A resident stands at the burnt entrance of a building following a series of attacks against journalists in Athens on Friday. (Reuters/John Kolesidis)
A resident stands at the burnt entrance of a building following a series of attacks against journalists in Athens on Friday. (Reuters/John Kolesidis)

Greek journalists targeted from all sides

Greek journalists are on the alert since five small bombs exploded Friday on the doorsteps of the homes of several journalists in Athens. Although the makeshift devices only damaged the buildings’ entrances and no one was hurt, the attacks appear to be warning shots in a tense social context where journalists are increasingly in the firing line.

Greece has been in the throes of a deep recession for years and at the behest of its EU partners and international financial institutions, the government has adopted tough austerity measures which have sparked a cascade of angry and at times violent protests.

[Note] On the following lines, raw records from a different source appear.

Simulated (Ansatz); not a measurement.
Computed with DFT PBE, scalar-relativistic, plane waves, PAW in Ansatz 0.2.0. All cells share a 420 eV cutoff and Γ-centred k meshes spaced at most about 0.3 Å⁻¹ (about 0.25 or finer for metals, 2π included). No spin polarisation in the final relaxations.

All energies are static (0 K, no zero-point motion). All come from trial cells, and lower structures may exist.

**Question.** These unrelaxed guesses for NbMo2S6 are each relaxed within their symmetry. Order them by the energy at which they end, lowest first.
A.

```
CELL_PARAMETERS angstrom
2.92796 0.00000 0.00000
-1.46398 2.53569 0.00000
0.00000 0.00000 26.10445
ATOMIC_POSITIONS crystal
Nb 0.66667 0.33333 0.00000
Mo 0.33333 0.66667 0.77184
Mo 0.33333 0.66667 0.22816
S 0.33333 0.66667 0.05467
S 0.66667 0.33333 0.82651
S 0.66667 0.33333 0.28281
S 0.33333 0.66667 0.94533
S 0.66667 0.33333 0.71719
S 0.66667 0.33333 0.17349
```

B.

Some radical groups have turned to direct attacks on public and private institutions deemed to represent the system. On Monday morning, unidentified assailants opened fire on the headquarters of Greece’s ruling center-right party, New Democracy, in the center of Athens, leading government spokesman Simos Kedikoglu to denounce what he described as “a new and worrying escalation of the effort to create terror in our society.”

The establishment media are also in the crosshairs. Friday’s attacks targeted journalists working with major news outlets: Antonis Skyllakos, director of the official Athens News Agency (AMNA), and his journalist wife Evangelia Baltatzi; Giorgos Ekonomeas, anchor with Mega TV; Antonis Liaros, an adviser to the ERT public television channel, and Petros Karsiotis, a crime reporter for Alpha TV. Christos Konstas, a former journalist and now spokesman of the state privatization agency, was also targeted.

In a message posted on the Internet, two unknown anarchist organizations calling themselves “Fighting Minority” and “Circles of Offenders/Nuclei of Lawlessness” claimed responsibility for what they called “attacks against the state,” as if these journalists were stooges of the government. The media, they argued, “are the main managers of the oppressing state designs, manipulating society accordingly.”

“It was a message to the media and to some journalists to change the way they report the news on the economic crisis,” said Manolis Kostidis, a journalist with the Eleftheros Typos daily newspaper, in an interview with Russia Today. “It is not easy to be a journalist in Greece,” he said. “We have to be careful about the way we are presenting the news.”

Amid the financial turmoil and social disruption, Greek journalists are targeted from all sides. On Thursday, a group of far-left militants broke into private radio station Real FM and forced the channel to broadcast a statement of solidarity with squatters who had been evicted from the Vila Amalia, an iconic meeting place for radicals and students in the Greek capital.

The far right has also joined the fray: Chryssi Avgi (Golden Dawn), the xenophobic neo-Nazi party which gained 7% of the vote and 18 seats in June’s election, has crudely dealt with journalists that it sees as hostile to its extremist views.  

The Greek government has strongly denounced these attacks against the press. “There is an open effort to terrorize the media, a vital part of our democracy,” said spokesman Kedikoglou.

But state authorities have also contributed to the deterioration of press freedom. In October, Greek police arrested Kostas Vaxevanis, a prominent journalist and the editor of the investigative magazine Hot Doc, who had published the Lagarde list, a document named after International Monetary Fund Managing Director Christine Lagarde that revealed the names of about 2,000 wealthy Greek citizens with Swiss bank accounts. Although he was released within a week, the prosecution appealed the decision and he is facing a retrial.

The police, who are suspected of collusion with the far-right, according to news reports, have also beaten up reporters and photojournalists covering street protests. “The police don’t want professional witnesses to the level of systematic violence they use against demonstrators, no matter how peaceful they are,” Mario Lolos, the president of the Greek photojournalists’ union, who had been brutally attacked by police while covering a demonstration, said in April 2012.

“Greek journalists will not be terrorized or stifled; democracy will not be threatened,” the Journalists’ Union of Athens Daily Newspapers (JUADN) said in a January 11 statement. However, even in the cradle of democracy, treating journalists as scapegoats for the woes of the country seems to be becoming the norm.